Hip to be Zen

January 27, 2010

A Stonehill Alumni Magazine interview with Religious Studies Professor Chris Ives, author of the new book "Imperial Way Zen."

Many people imagine Zen- a strand of Buddhism- as a loose collection of poets, hermits and eccentrics, playfully free from conventional morality.

While these representations may hold sway in the popular imagination, history presents a different picture. Zen leaders, for example, displayed zealous nationalism in Japan during World War II, and in his recent book, Imperial-Way Zen, Professor of Religious Studies Christopher Ives (above) explores the ethical issues around this historical record.

Today, Zen has become a popular notion- even a buzzword- in the Western world to describe cleaning products, spa packages and home accessories. SAM asked Ives to clarify some of the common, more mainstream conceptions of Zen.

SAM: Why has the idea of Zen become increasingly popular to Westerners?

Ives: In the 1960s, many people who had been brought up in Christian and Jewish traditions found themselves disenchanted with those religions and turned to Zen and other Asian religions as an alternative. They were looking for a religious path that emphasized meditation, mystical experience, closeness to nature and egalitarian forms of community.

Ironically, though some Zen temples that have been founded since the 1960s do indeed emphasize these things, traditional Zen has featured the kind of formality, ritualism, authoritarianism and institutional conservatism that those seekers ascribed t Christianity and Judaism.

SAM: What is the connection between Zen and the natural world?

Ives: In addition to the prominence of natural images and symbolism in its poetry and painting, Zen revolves around a set of doctrines and practices that subvert human estrangement from nature and the domination of nature.

For example, Zen calls into question the dualism between self and nature and offers meditative disciplines that foster a realization of how thoroughly embedded we are in nature. Zen teaches that we are one form of nature, living and dying in interrelationship with other things and dependent on many of them for our healthy existence.

SAM: Zen is a concept that is used in product marketing as well as an adjective to describe elements of design and landscaping. Would Zen principles support this type of common use?

Ives: In some cases, the term "Zen" has been used as an adjective in novel ways that at least seem partly congruent with the religion's doctrines or aesthetic. For example, when people use the term to describe natural or minimalist décor.
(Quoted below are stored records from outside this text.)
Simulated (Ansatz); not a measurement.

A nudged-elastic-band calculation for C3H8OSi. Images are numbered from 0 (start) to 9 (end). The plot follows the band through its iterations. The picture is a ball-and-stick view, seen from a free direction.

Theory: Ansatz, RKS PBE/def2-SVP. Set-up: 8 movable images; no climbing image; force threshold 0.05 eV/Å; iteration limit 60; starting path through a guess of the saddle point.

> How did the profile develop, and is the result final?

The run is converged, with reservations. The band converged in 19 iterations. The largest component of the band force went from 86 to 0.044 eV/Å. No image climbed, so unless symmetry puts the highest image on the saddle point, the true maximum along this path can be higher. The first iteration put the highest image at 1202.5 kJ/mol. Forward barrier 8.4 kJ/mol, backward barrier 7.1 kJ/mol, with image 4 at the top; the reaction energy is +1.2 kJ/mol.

In other cases, people use "Zen" in ways that stretch its meaning beyond anything related to the religion, turning it into a hip signifier that has little specific meaning beyond its exotic cachet. With Zen's traditional value system emphasizing simplicity, nonattachment and relinquishment of selfish desire, it is ironic how Zen has been used to market goods that satisfy certain artificial, consumerist "wants" as opposed to basic human needs.

This piece appeared in the Stonehill Alumni Magazine Summer/Fall 2009 issue.